Tags: #jq #yq #shell #bash #json
💡 Documentation with interactive search for functions (very useful)
Here’s some basic usage examples…
$ cat /tmp/example.json | jq
{
"foo": "bar",
"errors": [
"beep"
]
}
{
"foo": null,
"errors": [
"boop"
]
}
{
"foo": {
"a": 1,
"b": 2
},
"errors": [
"beep"
]
}
{
"foo": {
"a": 3,
"b": 4
},
"errors": [
"beep",
"boop"
]
}
$ jq < /tmp/example.json
{
"foo": "bar",
"errors": [
"beep"
]
}
{
"foo": null,
"errors": [
"boop"
]
}
{
"foo": {
"a": 1,
"b": 2
},
"errors": [
"beep"
]
}
{
"foo": {
"a": 3,
"b": 4
},
"errors": [
"beep",
"boop"
]
}
$ jq .foo < /tmp/example.json
"bar"
null
{
"a": 1,
"b": 2
}
{
"a": 3,
"b": 4
}
$ jq keys < /tmp/example.json
[
"errors",
"foo"
]
[
"errors",
"foo"
]
[
"errors",
"foo"
]
[
"errors",
"foo"
]
$ jq '{renamed: .foo}' < /tmp/example.json
{
"renamed": "bar"
}
{
"renamed": null
}
{
"renamed": {
"a": 1,
"b": 2
}
}
{
"renamed": {
"a": 3,
"b": 4
}
}
$ jq 'select(.foo != null) | {renamed: .foo}' < /tmp/example.json
{
"renamed": "bar"
}
{
"renamed": {
"a": 1,
"b": 2
}
}
{
"renamed": {
"a": 3,
"b": 4
}
}
$ jq 'select(.foo != null and (.foo | type == "object") and .foo.a > 1) | {renamed: .foo}' < /tmp/example.json
{
"renamed": {
"a": 3,
"b": 4
}
}
$ jq 'select(.foo != null and (.foo | type == "object") and .foo.a > 1 and (.errors | length > 1 and any(.[]; contains("boop")))) | {renamed: .foo, errs: .errors}' < /tmp/example.json
{
"renamed": {
"a": 3,
"b": 4
},
"errs": [
"beep",
"boop"
]
}
When opened in Neovim:
:%!jq
:%!jq -c
:'<,'>!jq
:%!jq -c 'select(.errors | length > 1)'
More advanced jq
examples…
yq
examples…
With the following nd-json stream:
{
"result": {
"agent": "foo",
"count": "80",
}
}
{
"result": {
"agent": "bar",
"count": "123",
}
}
You can produce the following output:
"client: foo, count: 80"
"client: bar, count: 123"
By executing the following command:
cat data.json | jq '.result | "client: \(.agent), count: \(.count)"'
The .result
accesses the relevant field on each object in the stream.
We use |
to pipe the data to the next ‘script’ which defines the output string we want.
The \()
is interpolation syntax (you pass in the field, e.g. .count
). Interpolation must be used inside a string.
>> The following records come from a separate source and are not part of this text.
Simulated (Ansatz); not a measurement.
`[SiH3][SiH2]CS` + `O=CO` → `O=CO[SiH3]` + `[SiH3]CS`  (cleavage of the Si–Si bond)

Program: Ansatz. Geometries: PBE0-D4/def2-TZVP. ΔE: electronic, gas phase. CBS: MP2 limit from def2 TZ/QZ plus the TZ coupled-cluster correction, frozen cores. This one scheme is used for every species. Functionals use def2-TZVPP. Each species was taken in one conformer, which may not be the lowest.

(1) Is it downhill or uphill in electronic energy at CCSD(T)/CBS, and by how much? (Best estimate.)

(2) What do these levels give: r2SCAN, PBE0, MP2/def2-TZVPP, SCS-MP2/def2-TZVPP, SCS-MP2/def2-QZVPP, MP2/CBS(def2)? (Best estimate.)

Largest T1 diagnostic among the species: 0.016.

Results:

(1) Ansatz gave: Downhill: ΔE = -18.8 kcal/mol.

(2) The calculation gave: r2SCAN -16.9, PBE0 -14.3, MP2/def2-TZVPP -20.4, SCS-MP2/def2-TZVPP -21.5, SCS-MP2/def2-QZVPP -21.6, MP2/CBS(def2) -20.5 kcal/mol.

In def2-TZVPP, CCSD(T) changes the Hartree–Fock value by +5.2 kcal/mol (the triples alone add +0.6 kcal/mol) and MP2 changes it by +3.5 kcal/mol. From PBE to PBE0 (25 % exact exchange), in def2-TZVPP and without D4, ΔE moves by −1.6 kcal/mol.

NOTE: Make sure the interpolation syntax is quoted! See below JSON example that would break otherwise…
# i.e. JSON strings need to be quoted hence "\(<FIELD>)"
# GOOD
fastly kv-store list --json | jq '.Data.[] | {"name": "\(.Name)", "store_id": "\(.StoreID)"}'
# BROKEN
fastly kv-store list --json | jq '.Data.[] | {"name": \(.Name), "store_id": \(.StoreID)}'
Here is the example JSON
{
"commands": [
{
"name": "...",
...
},
]
}
We want to get the object that has a "name"
field set with a value of "compute"
. This means we need to first get the top-level "commands"
field, then dip inside its assigned list and find the relevant object.
go run cmd/fastly/main.go help --format json | jq '.commands[] | select(.name | contains("compute"))'
NOTE: an alternative to
contains
would be==
operator:fastly service list --json | jq 'map(select(.Name == "testing-tf-provider-reactivation-bug"))'
$ curl -s https://api.github.com/repos/hashicorp/terraform-plugin-docs/releases/latest | \
jq '.assets[] | select(.name | test("darwin")) | .browser_download_url' | \
xargs -I {} curl -sLo /tmp/tfplugindocs.zip {} | \
cd /tmp | \
unzip tfplugindocs.zip tfplugindocs | \
chmod +x ./tfplugindocs | \
./tfplugindocs -h
Below is an alternative approach I found via https://smarterco.de/download-latest-version-from-github-with-curl/
DOWNLOAD_URL=$(curl -s https://api.github.com/repos/felixb/swamp/releases/latest \
| grep browser_download_url \
| grep swamp_amd64 \
| cut -d '"' -f 4)
curl -s -L --create-dirs -o ~/downloadDir "$DOWNLOAD_URL"
function configure_rig_environment {
# The rig platform sets up the environment variables from the config.yml
# before even the scripts/prebuild (as part of a docker image build) is
# triggered. Because of the config.yml interpolation with other yaml files,
# it means we need to reset the CONFIG environment variable for testing.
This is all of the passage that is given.